August Wilson: The Writer’s Landscape: The first-ever exhibition dedicated to the life and works of August Wilson is now open! Learn More

Ricardo iamuuri Robinson
Radio Gulf

Radio Gulf is a sound installation by interdisciplinary sound artist Ricardo iamuuri Robinson. This new work of art considers a plethora of social gaps by dissecting the game of golf. It interrogates elements of racism, colorism, classism, acculturation, gentrification, imperialism, militarism, economics, ecology, defensive architecture and the sound of a people determined to be recognized as full human beings. A miniature golf fairway encourages attendees to reconsider if this way of living has been fair at all.

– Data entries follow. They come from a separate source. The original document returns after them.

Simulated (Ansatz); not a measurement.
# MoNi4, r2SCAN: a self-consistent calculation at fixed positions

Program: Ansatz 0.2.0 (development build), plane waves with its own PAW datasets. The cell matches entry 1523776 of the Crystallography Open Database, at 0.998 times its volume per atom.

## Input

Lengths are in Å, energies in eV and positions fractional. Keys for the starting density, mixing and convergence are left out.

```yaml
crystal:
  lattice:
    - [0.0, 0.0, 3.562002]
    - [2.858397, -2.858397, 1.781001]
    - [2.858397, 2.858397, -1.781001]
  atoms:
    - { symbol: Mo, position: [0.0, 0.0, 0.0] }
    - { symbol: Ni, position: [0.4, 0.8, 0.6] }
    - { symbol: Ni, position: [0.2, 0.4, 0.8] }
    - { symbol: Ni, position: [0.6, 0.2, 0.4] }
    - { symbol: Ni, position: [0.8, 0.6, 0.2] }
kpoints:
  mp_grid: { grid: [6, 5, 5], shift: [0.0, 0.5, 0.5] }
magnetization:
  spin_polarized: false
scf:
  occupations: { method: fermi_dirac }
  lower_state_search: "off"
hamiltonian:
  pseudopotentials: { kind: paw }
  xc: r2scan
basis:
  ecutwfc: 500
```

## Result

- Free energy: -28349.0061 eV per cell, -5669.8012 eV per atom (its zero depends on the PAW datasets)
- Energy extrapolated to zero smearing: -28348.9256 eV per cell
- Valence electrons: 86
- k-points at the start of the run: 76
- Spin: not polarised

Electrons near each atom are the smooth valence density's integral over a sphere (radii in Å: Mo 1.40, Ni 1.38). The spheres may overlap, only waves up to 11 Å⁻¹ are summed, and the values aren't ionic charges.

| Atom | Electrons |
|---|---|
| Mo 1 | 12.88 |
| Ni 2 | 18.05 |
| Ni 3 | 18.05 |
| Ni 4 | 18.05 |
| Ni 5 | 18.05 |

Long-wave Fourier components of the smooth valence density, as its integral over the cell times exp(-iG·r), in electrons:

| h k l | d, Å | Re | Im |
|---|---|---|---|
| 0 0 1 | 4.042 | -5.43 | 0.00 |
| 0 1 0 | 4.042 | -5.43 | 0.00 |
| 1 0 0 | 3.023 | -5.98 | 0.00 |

Radio Gulf is an ode to August Wilson’s final work of art: Radio Golf. The sound installation transforms the title to depict the sound of the distance between understanding what the game reveals and what the game conceals. The sound art articulates the gulf/disconnect between black culture and whiteness. The artificial grass, 400 tees, 400 golf balls, one hole in the green, a soundscape and video projections, intersect to make this exhibition a provocative work of art that inspires thought and deep listening.


Ricardo iamuuri Robinson

About Ricardo iamuuri Robinson

“The listener is always the composer.”
~Ricardo iamuuri Robinson

Ricardo iamuuri Robinson is an interdisciplinary sound artist whose work explores acoustic ecologies (a discipline studying the relationship, mediated through sound, between human beings and their environment) spatial relations between audition and quietude, transmission and reception —from social soundscapes to geographical soundtracks to individual interpretations of sonic histories and narratives. Robinson’s projects employ mediations by: research, field recording, archiving, media archeology, filmmaking, site specific sound sculptures, performance art and creative listening engagements. Robinson’s work is committed to a deeper understanding of the ways we listen and allow sound to inform and influence our relationships.

Recent works, The Sunscreen Conspiracy, and Blackbody, White Noise, focus specifically on narratives about race, geography, and particularly the relationship between black people, white progress, labor, technology, media and the environment.